[time-nuts] Why using HP5370 ext-ref is (maybe) a bad idea

Poul-Henning Kamp phk at phk.freebsd.dk
Mon Mar 3 07:26:55 UTC 2014


In message <E7A494F6-78F1-4568-8BD3-D94A32DEBB8B at rtty.us>, Bob Camp writes:

>Do you have any idea how 'clean' your 200 MHz signal is? The manual 
>suggests getting it to -65 dbc for subs using a spectrum analyzer. That's
>pretty far down. I seem to recall the adjustment process being a bit tedious
>(lots of back and forth). 

My estimate is that all harmonics are at least -50 and most probably
-60 down.  The 10MHz is probably the worst.

My Lab is not really set up for RF work, so this is probably an
area where one of the hams could do lot more competent job than me.


I've attached a plot of one of the runs yesterday, beause things
are more complicated than I initially thought.

The vertical bars are AVG +/- STDDEV of 1000 sample TI on a 10MHz
from my HP3336 in start-com mode.

The X-axis is the phase offset set on the HP3336 in degrees, and
represents the phase difference between the ext-ref and start+stop
signals on the HP5370 plus some arbitrary offset due to cables etc.

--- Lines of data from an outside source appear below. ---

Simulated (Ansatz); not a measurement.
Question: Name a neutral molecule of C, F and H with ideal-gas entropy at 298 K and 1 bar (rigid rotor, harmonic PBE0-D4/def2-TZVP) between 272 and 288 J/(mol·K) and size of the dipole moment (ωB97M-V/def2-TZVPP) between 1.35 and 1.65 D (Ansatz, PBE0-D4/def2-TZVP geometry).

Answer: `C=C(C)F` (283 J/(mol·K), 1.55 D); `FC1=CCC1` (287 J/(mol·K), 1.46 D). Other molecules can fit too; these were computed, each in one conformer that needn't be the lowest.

Obviously, the phase difference has no systematic meaning for the red
bars, since it is free running on the OCXO at some frequency offset
from the input signal.

Yet, it is quite evident that there still is a periodicity in the
data, which peaks around 0, 5, 10 and 15 degrees.

The green bars however...

The initial artifact I noticed when I just plotted the STDDEV is
still there, around 9 degrees where both the average and the stddev
take a hop.

But that blib is peanuts relative to the 3-degree periodicity
for which I have absolutely no explanation, and the equally
evident 18-degree periodicity.

The 3-degree periodicity cannot be a simple harmonic, it it were
it would be a 1.2 GHz signal.  (360/3 * 10 MHz = 1200 MHz)

But what then ?

As in a canonical scientific paper, I have to conclude that more
research is clearly needed, and I'd really love to see what results
other people might get.

In the meantime, run you 5370 on internal clock, and rely on the
law of big numbers.

Poul-Henning

-- 
Poul-Henning Kamp       | UNIX since Zilog Zeus 3.20
phk at FreeBSD.ORG         | TCP/IP since RFC 956
FreeBSD committer       | BSD since 4.3-tahoe    
Never attribute to malice what can adequately be explained by incompetence.